Let's start with the particulars. Juninho will slot in perfectly at midfield, either central or left, in a very similar role to the one he played, and played well, for Vasco de Gama. This is no small thing: Vasco de Gama finished fifth in top flight Brazilian soccer. And Juninho led the team in assists, with eight, while adding seven goals of his own. His primary strengths are pinpoint passing, making him the kind of midfielder the Red Bulls have needed for years, and free kicks, which will banish forever the possibility that Roy Miller will take another, as he did in the waning seconds of the team's 2012 playoff loss to D.C. United.

About his age: yes, he will be 38. But the Red Bulls are not building for the long-term here, and unlike most of their history, they really should be building for the present. Thierry Henry represents the kind of talent that the team has never had the chance to build around in its history, and his near-M.V.P. season in 2012 reinforced that he is one of the best players in the league. But Henry also turned 35 this past summer, and is entering the final year of his contract. His skills could betray him at any time, and he might not even be around beyond next season. Time is of the essence.

What Juninho does for Henry, by creating passing lanes and functioning as de facto playmaker for the attack, is eliminate the need for Henry to drift back into midfield, as he so often has during his Red Bulls tenure. Henry will tell you that he did so often for Arsenal as well, but he was much younger when he did that. The Red Bulls want him in a position to score as often as possible, and not only will Juninho's passes help with that, so will the fact that someone other than Henry is able to make them.
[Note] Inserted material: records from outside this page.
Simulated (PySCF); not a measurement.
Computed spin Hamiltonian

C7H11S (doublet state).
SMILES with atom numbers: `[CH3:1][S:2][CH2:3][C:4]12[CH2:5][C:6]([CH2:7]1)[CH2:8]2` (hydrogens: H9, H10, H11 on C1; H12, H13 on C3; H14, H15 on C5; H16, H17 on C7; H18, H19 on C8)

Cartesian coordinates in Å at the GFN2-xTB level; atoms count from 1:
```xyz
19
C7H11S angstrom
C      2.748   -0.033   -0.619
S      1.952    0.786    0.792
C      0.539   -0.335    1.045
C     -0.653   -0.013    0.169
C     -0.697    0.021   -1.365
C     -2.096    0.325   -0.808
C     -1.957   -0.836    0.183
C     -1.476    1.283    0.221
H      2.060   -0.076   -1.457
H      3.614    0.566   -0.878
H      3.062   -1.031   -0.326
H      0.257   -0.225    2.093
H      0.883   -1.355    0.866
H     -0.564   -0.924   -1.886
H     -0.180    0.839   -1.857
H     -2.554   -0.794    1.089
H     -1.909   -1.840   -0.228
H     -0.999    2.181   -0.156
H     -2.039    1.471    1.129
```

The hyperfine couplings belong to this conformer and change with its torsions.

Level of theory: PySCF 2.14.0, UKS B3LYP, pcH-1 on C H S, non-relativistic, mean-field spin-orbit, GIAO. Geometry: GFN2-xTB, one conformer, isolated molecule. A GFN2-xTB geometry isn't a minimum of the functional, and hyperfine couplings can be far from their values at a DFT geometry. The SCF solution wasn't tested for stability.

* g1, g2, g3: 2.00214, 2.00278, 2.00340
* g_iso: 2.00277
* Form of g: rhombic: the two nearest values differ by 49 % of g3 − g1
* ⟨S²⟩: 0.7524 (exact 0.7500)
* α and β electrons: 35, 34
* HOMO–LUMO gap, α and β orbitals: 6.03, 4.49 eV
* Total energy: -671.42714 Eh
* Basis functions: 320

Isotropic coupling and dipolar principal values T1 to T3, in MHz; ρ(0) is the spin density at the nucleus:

Juninho is not particularly fast anymore, and he's not going to do much defending. That's where having a fit Tim Cahill around, not to mention Dax McCarty, an elite defender who could pair with Juninho in central midfield, should smooth over any defensive problems that come from a midfield presence with his primary focus on the goal.

Also: Juninho was not signed as a designated player, which would have used up one of the three slots on an M.L.S. roster that are exempt from the salary cap restrictions. Cahill and Henry are the two D.P.s currently under contract, while the release of Marquez has opened up a third. So if another top-tier talent who wouldn't fit within the M.L.S. salary cap becomes available this winter, such as Kaka, the Red Bulls won't have sacrificed their ability to pounce.

There are no guarantees. But this time, as the Red Bulls buy yet another fading star, they may be getting exactly what they need.